Lee figured, “Let’s do that by setting goals to do crazy stuff and let’s use the crazy stuff to raise money.”
This year, after a number of Spartan obstacle races, Lee wanted to step things up for 2016 with something that would make people say, “Holy crap! I would never do that!”
“Otherwise,” Lee said, “it doesn’t grab people’s attention.”
Lee factored in his fear of heights and thought, hmm … let’s climb a mountain.
So this year’s crazy challenge is to climb Mount Baker in Seattle, said Lee.
Mount Baker is an ‘active glaciated andesitic stratovolcano,’ part of the Cascade Volcanic Arc, and the third highest peak in the state of Washington at 10,781 feet.
In preparation, Lee trained on “how not to die,” as he put it, and he will be joined by two other mates when they begin the climb on Thursday, July 16.
“Like everyone, I need a goal of something to motivate me,” said Lee. He still gets up at 5:00 am to train and workout every morning. “When you’re getting up at 5:00 am, it’s good to have that goal of, holy crap, I have to climb a mountain in two weeks!”

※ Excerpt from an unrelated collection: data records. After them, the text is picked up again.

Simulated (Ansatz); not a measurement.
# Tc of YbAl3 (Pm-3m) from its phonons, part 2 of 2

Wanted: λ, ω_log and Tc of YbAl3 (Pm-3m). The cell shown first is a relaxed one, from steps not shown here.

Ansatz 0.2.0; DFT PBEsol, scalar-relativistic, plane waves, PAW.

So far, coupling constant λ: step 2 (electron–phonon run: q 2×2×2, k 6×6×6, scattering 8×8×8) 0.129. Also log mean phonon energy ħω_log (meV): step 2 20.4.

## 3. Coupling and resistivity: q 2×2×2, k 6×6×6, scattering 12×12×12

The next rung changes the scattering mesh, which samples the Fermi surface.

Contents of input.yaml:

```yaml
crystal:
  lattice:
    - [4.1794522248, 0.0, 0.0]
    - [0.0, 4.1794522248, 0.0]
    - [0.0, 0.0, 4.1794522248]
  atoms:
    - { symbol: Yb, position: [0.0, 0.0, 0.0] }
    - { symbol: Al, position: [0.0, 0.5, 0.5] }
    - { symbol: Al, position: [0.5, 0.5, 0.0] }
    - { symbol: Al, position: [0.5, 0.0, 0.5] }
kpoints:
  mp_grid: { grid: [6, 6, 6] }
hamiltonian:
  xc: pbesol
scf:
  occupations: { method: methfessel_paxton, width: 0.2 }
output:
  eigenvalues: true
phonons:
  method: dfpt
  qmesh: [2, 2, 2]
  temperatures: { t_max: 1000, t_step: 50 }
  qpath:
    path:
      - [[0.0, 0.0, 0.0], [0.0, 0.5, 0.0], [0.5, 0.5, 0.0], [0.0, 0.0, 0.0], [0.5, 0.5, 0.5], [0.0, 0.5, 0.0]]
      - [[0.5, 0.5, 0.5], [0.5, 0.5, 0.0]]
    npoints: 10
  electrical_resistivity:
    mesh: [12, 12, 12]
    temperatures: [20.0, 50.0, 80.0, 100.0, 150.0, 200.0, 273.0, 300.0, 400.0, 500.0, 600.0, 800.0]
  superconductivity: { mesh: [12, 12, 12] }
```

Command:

BoomerangFit is now ten boomers strong. If you’re interested in learning more about the group that does “survivable, crazy, but not stupid” challenges all to keep themselves strong against the threat of Alzheimer’s while raising money for a cure, visit www.boomerangfit.com. To support Lee’s Mount Baker challenge, you can donate online at www.curealz.org/heroes/team-boomerangfit.
“I got two kids in college, so I need to stay alive for a few years,” said Lee.